I would like to list the questions what we have to answer in following sections.
1. The Mythical 10x Programmer
- "Do your best not to have very weak engineers on your team at all". How do you get rid of very weak engineers from your team? We are not likely to be able to fire the developers due to their performance, at least in Japanese traditional culture*3. What can we do is just assigning another task to such kinds of developers. Commonly, finding the task suitable for each employee is considered as the duty of their employers or managers. Actually, less-skilled engineers are often assigned to tasks like just typing code following the "detailed design" *4, testing programs manually following the checklists that other developers wrote *5, or the tasks less related to programming skills. But this kind of tasks are limited.
2. No Single Metric Captures Productivity
- "The management stopped asking his(Bill Atkinson’s) LOC". How about other developers?
- "... measuring productivity by LOC is clearly fraught". Even nowadays, measuring productivity based on LOC is a major method in the enterprise application development in Japan *6. Because managers think almost ordinary (average skilled) developers are not like Bill Atkinson, and they don’t have skills to implement functional/non-functional requirements with code deletion (it is true more or less). Some of those developers don’t want to be high-skilled developers (I’ve heard one of them said "I don’t want to design something. I just want to write code in peace."). Should they stop to measure productivity based on LOC? Or, LOC is still an appropriate productivity index for ordinary developers?

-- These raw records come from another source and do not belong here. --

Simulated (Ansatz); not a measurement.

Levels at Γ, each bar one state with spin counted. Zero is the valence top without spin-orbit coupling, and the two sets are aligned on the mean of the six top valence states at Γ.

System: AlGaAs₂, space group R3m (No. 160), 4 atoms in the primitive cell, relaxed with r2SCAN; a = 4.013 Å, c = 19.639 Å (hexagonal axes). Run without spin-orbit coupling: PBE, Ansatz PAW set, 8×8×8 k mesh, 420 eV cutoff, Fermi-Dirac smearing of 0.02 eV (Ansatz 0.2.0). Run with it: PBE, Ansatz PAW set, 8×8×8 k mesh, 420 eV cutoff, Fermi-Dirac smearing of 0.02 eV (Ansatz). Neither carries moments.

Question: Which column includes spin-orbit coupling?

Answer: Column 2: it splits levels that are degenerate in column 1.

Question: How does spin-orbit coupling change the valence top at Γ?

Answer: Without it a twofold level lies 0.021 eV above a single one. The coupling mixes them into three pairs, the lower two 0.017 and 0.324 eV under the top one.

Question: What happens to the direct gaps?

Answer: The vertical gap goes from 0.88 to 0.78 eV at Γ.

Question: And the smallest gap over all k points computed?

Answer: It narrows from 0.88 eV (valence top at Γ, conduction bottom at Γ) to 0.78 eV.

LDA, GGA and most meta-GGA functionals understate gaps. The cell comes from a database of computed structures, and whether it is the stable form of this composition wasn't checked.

- In the enterprise application software development, architectural design and the business logic design are easily separated. In this situation, the code deletion is not likely caused by business logic design. It is not appropriate to measure the productivity of architectural design based on LOC, but how about the business logic design?
- "developers do not like having metrics focused on identifying the productivity of individual engineers". What kind of preconditions are there? If the workers union has strong power (so they are not likely fired due to their performance, and they don’t worry about keeping their jobs), and the individual developers don’t have to worry about their performance grading (because business performance evaluation is based on what their team, not the individuals, achieved), and developers just want to their aptitude for software development (because they think that finding the task suitable for each employee is the duty of their employers), the developers do not like such kind of metrics even in that situation?
- Some developers don’t worry about privacy issues through their performance. They even think it is good for performance to sign their name to their deliverable, because think about their responsibility through signing. What is the difference of those developers and Googlers?
- Is it valuable to make effective countermeasure to unnecessary code? There are some trials to find "clone codes" from codebase: CCFinder *7.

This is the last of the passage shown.